Following Indigenous People’s resistance, the Compliance Advisory Ombudsman (CAO) – the accountability mechanism for the International Finance Corporation’s (IFC), the World Bank’s private sector arm – is investigating the IFC’s role in supporting the Pathivara cable car project in Mukkumlung, a sacred site in the Himalayas, Nepal. The project’s developer, IME Group, received advisory support from the IFC between 2022 and 2024, and investments of over $50 million plus $500 million in trade finance guarantees over the past decade.
In August 2025, Indigenous leaders filed a complaint to the CAO, claiming the IFC failed to ensure that IME Group complied with IFC’s Performance Standards, since it did not perform a formal Environmental Impact Assessment, despite the high social and environmental impacts of the project. By December 2025, over 10,000 trees had been felled in habitats of endangered species, while protestors have faced violent repression by the police. While the IFC only made its involvement public in July 2024, when it exited the project, it continues to invest in Global IME Bank, which is part of the IME Group.
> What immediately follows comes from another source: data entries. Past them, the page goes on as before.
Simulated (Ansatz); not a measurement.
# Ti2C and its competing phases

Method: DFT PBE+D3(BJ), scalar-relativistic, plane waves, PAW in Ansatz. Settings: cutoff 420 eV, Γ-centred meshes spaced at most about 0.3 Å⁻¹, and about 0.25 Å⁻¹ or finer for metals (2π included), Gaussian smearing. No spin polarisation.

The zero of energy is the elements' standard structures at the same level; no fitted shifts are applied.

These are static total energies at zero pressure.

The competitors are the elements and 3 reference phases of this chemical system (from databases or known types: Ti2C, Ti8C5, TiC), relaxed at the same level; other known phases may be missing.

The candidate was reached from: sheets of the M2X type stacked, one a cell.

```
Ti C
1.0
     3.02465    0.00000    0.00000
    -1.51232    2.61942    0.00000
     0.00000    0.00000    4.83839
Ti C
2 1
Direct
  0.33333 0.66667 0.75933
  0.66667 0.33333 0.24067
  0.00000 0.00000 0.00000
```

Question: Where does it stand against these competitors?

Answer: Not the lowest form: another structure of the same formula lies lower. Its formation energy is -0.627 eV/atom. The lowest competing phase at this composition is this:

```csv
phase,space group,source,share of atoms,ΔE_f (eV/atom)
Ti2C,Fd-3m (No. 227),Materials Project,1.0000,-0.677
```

“Indigenous Limbu people did not give their consent for this project on their land, and they are facing ongoing retaliation. We hope this can help both to stop further abuses and secure remedy for affected communities, and to ensure the IFC learns lessons to inform the review of Performance Standards,” said Kate Geary, of international civil society organisation Recourse.
On 1 April, the CAO released an Assessment Report on the Nepal Pathivara cable car complaint, announcing the case has been transferred to compliance appraisal.